The first time I was told to, “go home” was when I was the child of a single mother in a culture where the good people were measured by certain outward appearances and the rest of us were labeled as “bad”. My mama tried everything. I was always dressed nicely, my hair was brushed, I obeyed, we showed up and were helpful. In the end, I was always still the child of a divorced woman. When girls had sleep overs, when people gathered or when they were chosen to participate I was told, “go home”. It was too risky to include a child that might lead other children to sin.
All the while, I knew. I knew my value. I knew what the other kids were doing when their parents weren’t looking, but never told. Places of faith were hard for me.
Later, I could remember being told to, “go home” again. It was at a Food event. I had poured my heart and soul into that day and there at the end my friend Amanda with the tamales and other women working to lean into their calling were told that it wasn’t going to be enough. I cried. I was vulnerable.
Deep inside, I expected everyone around me to see how strong I was, instead they said, “Go home and we will take it from here. Thanks for gathering these folks and helping us see this opportunity, but you need to go home to your family and rest.” That was part true.
I did need to go home. I did need to rest. But only to gather up strength to show up again, over and over again, and that’s what I’ve done. It’s there at home that we find our power.
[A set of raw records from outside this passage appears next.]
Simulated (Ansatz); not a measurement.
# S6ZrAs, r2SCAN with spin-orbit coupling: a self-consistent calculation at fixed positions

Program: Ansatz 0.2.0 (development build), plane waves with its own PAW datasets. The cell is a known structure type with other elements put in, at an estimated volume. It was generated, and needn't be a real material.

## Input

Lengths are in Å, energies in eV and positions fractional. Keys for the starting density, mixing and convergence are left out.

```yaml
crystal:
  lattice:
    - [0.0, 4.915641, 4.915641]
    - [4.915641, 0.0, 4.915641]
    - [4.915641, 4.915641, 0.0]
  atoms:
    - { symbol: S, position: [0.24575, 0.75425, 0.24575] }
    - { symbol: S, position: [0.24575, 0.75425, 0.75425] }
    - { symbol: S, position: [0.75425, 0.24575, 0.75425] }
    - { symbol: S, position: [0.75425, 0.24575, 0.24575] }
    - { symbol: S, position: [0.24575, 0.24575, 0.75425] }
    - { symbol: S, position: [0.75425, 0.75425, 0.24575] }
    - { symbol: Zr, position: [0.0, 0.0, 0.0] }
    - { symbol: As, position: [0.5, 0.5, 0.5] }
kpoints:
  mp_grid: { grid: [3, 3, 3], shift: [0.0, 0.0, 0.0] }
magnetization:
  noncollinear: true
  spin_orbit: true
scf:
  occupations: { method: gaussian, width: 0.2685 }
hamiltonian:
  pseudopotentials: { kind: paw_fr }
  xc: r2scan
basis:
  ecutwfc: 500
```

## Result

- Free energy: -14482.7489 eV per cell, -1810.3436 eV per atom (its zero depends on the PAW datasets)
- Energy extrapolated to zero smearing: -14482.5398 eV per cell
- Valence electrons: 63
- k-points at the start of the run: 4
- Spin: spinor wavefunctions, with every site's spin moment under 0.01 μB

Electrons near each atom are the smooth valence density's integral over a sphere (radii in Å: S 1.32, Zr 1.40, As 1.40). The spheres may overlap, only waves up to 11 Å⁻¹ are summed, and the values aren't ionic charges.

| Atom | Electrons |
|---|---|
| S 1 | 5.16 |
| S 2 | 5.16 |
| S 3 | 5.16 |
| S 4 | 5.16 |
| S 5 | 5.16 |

We need the folks on the margins to gather up their strength and show up. They are the ones that know what we need to know. They make things work. They use common words in common ways to do common things that make life worth living.
Some of you may feel strongly about the words “go home” used against Beth Moore recently. Some of you may have no idea why those words matter, but those of you like me, know. Those words hit you to the core and your response might be, "I’ll keep showing up. Watch me. I’m just getting started.”